The objective of this study is to clarify the mechanism of long-term variation for nutrient discharge in the Seto Inland Sea. Especially, we 1)evaluated the effect of Submarine Groundwater Discharge(SGD)on nutrient discharge from land to the sea using newly developed model, and 2)confirmed the effect of climate change and human activity on the long-term nutrient discharge in watershed, and 3)evaluated the nutrient retention efficiency by small weirs on the stream using hydrodynamic ecological model, and 4)discussed the mechanism of nutrient discharge from land to the sea and suggested the reuse of phosphorus. The results are summarized as follows:
1)The estimated SGD by the new model corresponded with the water balance method. Therefore, this method made possible to evaluate SGDs spatially and quantitatively. Amount of nutrient discharge via SGD based on the new method was equal to 10% of total amount of river discharge. On the other hands, phosphorus discharge of SGD was 3.6 times larger than that of river discharge. Therefore, it was confirmed that SGD was one of the important nutrient sources to the sea.

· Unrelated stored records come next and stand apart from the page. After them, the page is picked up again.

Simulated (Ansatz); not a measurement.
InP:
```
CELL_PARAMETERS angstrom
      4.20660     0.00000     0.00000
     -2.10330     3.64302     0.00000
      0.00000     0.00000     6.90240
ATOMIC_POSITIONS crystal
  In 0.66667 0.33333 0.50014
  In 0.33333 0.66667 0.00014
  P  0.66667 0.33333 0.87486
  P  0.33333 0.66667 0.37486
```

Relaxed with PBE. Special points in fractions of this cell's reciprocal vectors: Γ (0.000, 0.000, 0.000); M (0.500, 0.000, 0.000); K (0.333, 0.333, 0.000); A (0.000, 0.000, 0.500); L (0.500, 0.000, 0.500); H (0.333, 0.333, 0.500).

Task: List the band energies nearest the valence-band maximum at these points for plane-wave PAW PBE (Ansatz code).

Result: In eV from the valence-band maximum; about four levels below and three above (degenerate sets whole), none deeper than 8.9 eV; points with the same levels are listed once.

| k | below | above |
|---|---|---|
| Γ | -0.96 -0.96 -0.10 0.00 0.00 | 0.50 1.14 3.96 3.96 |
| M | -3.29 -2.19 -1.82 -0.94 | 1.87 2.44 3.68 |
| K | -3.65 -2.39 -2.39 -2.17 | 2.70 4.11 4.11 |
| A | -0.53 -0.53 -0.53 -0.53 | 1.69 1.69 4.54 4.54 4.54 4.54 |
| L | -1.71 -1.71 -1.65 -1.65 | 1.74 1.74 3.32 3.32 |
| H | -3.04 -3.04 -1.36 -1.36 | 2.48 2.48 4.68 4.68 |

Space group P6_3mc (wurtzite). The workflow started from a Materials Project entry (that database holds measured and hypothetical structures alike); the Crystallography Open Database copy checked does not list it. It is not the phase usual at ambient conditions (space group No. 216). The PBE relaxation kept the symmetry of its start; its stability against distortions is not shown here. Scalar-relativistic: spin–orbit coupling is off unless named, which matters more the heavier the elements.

2)The decrease trend of precipitation and discharge were confirmed from long-term record of the Asahi River watershed. Result of analysis for nutrient discharge in long-term using a quasi-distributed hydrological model(Soil Water Assessment Tool; SWAT)indicates there is a relationship between precipitation and magnitude of phosphorus discharge. This result indicates that phosphorus could be delivered to the sea mainly in the wet year. Based on the long-term analysis, land use change from farmland to residence has confirmed due to increasing of human population in the Takaya River watershed. The variation of nutrient concentration indicated two significant trends. One is that nitrate has been increasing while particulate phosphorus has been decreasing. This result suggested that nitrate and particulate phosphorus were influenced by human population and total area of farmland in the watershed, respectively. Another is that phosphate and ammonium have decreased since 1998 by construction of large weirs on the stream.
3)A result of simulation for nutrient dynamics in a small reservoir using a hydrodynamic ecological model indicates that phosphorus overflows from water column to downstream in flood event, while it circulates with sedimentation - resuspension prosess inside the reservoir in ordinary condition. The net flux of phosphorus was estimated that 23% of total inflow is trapped in the reservoir and the residue is overflowed toward downstream. On the other hands, the net flux of nitrogen was estimated that 15% of total inflow is trapped as sedimentation, 26% is attenuated by denitrification and the residue is overflowed. These results suggest that the small reservoir has a capability of nutrient retention.
4)A result of trace for source of phosphorus in the Takaya River watershed indicates that the phosphorus discharge from middle stream was higher than that from upper stream because there were not anthropogenic sources in upper stream. In middle stream, soluble phosphorus discharged from domestic wastewater while particle phosphorus discharged from agricultural wastewater. Source of phosphorus in the Takaya watershed was consisted of domestic wastewater and agricultural wastewater with 1:1. The total sediment in the reservoir was estimated to be 62352 ton include 42.4 ton of phosphorus. This result was equal to an accumulation of 15 years of the estimated annual sediment load. It was confirmed that phosphorus in the pore water was actually higher concentration than that in the water column. And also, simulation result indicated phosphorus, which is equal to approximately 4.4 times of the river flux, circulates in a short time in the reservoir. Hence, abundant phosphorus in the sediment was confirmed by field survey and simulation. Consequently, these results suggest the small reservoir could be a sink of phosphorus and its possibility for reuse.